Tip 1 - Carefully adjust the number of threads

The number of threads determines how much workload you can generate against the database. Imagine that you are trying to run a test with 10,000 operations per second, but you are only achieving 8,000 operations per second. Is this because the database can't keep up with the load? Not necessarily. Imagine that you are running with 100 client threads (e.g. "-threads 100") and each operation is taking 12 milliseconds on average. Each thread will only be able to generate 83 operations per second, because each thread operates sequentially. Over 100 threads, your client will only generate 8300 operations per second, even if the database can support more. Increasing the number of threads ensures there are enough parallel clients hitting the database so that the database, not the client, is the bottleneck.
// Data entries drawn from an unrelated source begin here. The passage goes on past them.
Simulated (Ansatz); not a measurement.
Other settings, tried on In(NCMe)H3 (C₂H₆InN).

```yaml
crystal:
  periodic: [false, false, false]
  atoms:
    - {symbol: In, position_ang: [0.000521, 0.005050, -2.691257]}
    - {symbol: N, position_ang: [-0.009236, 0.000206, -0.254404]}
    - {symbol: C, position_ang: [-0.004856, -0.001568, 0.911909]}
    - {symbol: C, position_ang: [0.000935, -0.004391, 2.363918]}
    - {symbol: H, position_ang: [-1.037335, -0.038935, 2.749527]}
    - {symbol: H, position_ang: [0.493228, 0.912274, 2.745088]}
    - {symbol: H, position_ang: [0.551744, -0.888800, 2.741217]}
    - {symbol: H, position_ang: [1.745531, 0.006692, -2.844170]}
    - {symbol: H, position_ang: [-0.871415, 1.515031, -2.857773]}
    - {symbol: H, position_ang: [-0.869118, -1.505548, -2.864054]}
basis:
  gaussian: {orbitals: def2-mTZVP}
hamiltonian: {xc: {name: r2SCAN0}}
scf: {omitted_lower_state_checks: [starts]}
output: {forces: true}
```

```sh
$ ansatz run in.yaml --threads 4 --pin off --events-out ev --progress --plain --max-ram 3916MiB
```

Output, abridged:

To calculate the number of threads needed, you should have some idea of the expected latency. For example, at 10,000 operations per second, we might expect the database to have a latency of 10-30 milliseconds on average. So you to generate 10,000 operations per second, you will need (Ops per sec / (1000 / avg latency in ms) ), or (10000/(1000/30))=300 threads. In fact, to be conservative, you might consider having 400 threads. Although this is a lot of threads, each thread will spend most of its time waiting for the database to respond, so the context switching overhead will be low.

Experiment with increasing the number of threads, especially if you find you are not reaching your target throughput. Eventually, of course, you will saturate the database and there will be no way to increase the number of threads to get more throughput (in fact, increasing the number of client threads may make things worse) but you need to have enough threads to ensure it is the database, not the client, that is the bottleneck.